Making Vision Transformers Efficient from A Token Sparsification View

The quadratic computational complexity to the number of tokens limits the practical applications of Vision Transformers (ViTs). Several works propose to prune redundant tokens to achieve efficient ViTs. However, these methods generally suffer from (i) dramatic accuracy drops, (ii) application difficulty in the local vision transformer, and (iii) non-general-purpose networks for downstream tasks. In this work, we propose a novel Semantic Token ViT (STViT), for efficient global and local vision transformers, which can also be revised to serve as backbone for downstream tasks. The semantic tokens represent cluster centers, and they are initialized by pooling image tokens in space and recovered by attention, which can adaptively represent global or local semantic information. Due to the cluster properties, a few semantic tokens can attain the same effect as vast image tokens, for both global and local vision transformers. For instance, only 16 semantic tokens on DeiT-(Tiny,Small,Base) can achieve the same accuracy with more than 100% inference speed improvement and nearly 60% FLOPs reduction; on Swin-(Tiny,Small,Base), we can employ 16 semantic tokens in each window to further speed it up by around 20% with slight accuracy increase. Besides great success in image classification, we also extend our method to video recognition. In addition, we design a STViT-R(ecover) network to restore the detailed spatial information based on the STViT, making it work for downstream tasks, which is powerless for previous token sparsification methods. Experiments demonstrate that our method can achieve competitive results compared to the original networks in object detection and instance segmentation, with over 30% FLOPs reduction for backbone.

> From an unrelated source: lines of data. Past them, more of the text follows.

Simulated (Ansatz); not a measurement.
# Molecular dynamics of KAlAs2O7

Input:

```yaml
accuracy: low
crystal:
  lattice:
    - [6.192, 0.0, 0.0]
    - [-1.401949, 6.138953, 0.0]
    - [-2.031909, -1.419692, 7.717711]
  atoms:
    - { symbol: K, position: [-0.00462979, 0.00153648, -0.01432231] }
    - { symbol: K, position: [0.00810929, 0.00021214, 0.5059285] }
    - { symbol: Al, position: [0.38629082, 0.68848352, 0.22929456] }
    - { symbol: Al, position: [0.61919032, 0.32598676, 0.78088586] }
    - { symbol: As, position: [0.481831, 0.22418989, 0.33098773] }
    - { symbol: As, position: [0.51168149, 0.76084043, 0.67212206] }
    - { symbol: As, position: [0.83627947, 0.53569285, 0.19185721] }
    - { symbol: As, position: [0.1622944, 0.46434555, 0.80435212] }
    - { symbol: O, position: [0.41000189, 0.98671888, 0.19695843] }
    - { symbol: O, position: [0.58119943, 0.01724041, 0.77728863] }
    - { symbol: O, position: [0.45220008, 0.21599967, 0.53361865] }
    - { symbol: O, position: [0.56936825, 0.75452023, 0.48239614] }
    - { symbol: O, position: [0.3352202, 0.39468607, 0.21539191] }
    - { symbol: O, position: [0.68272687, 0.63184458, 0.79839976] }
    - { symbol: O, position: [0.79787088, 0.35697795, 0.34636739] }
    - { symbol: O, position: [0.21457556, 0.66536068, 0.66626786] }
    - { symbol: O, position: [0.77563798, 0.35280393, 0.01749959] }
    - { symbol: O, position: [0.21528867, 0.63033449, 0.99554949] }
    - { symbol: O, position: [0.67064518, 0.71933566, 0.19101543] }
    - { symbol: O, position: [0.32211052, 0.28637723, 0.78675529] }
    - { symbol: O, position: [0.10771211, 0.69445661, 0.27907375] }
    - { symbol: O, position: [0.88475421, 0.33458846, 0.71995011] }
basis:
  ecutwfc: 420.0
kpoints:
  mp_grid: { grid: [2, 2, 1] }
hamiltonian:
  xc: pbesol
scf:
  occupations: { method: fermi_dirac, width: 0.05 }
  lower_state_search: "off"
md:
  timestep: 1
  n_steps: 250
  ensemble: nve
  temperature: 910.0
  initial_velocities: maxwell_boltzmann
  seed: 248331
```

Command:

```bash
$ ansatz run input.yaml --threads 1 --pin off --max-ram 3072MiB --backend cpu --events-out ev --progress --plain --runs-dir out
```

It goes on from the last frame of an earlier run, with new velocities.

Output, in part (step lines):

翻译：视觉Transformer（ViT）的二次计算复杂度与标记数量成正比，这限制了其实际应用。现有工作通过剪枝冗余标记实现高效ViT，但普遍存在以下问题：（i）精度显著下降，（ii）难以应用于局部视觉Transformer，（iii）无法成为面向下游任务的通用网络。本文提出一种新型语义标记ViT（STViT），可同时适用于全局与局部视觉Transformer，并能改造为下游任务的骨干网络。语义标记代表聚类中心，通过空间池化图像标记进行初始化，并借助注意力机制恢复，可自适应表征全局或局部语义信息。得益于聚类特性，少量语义标记即可达到与海量图像标记相同的效果——在全局与局部视觉Transformer中均成立。例如，在DeiT（Tiny, Small, Base）上仅用16个语义标记即可保持原精度，同时推理速度提升超过100%、FLOPs减少近60%；在Swin（Tiny, Small, Base）的每个窗口中采用16个语义标记，可在精度略有提升的同时加速约20%。除图像分类外，本方法还可拓展至视频识别任务。此外，我们设计了基于STViT的STViT-R（Recover）网络，以恢复详细空间信息，使其能够支持此前标记稀疏化方法无法胜任的下游任务。实验表明，本方法在目标检测与实例分割任务中可与原始网络达到竞争性结果，同时骨干网络FLOPs减少超过30%。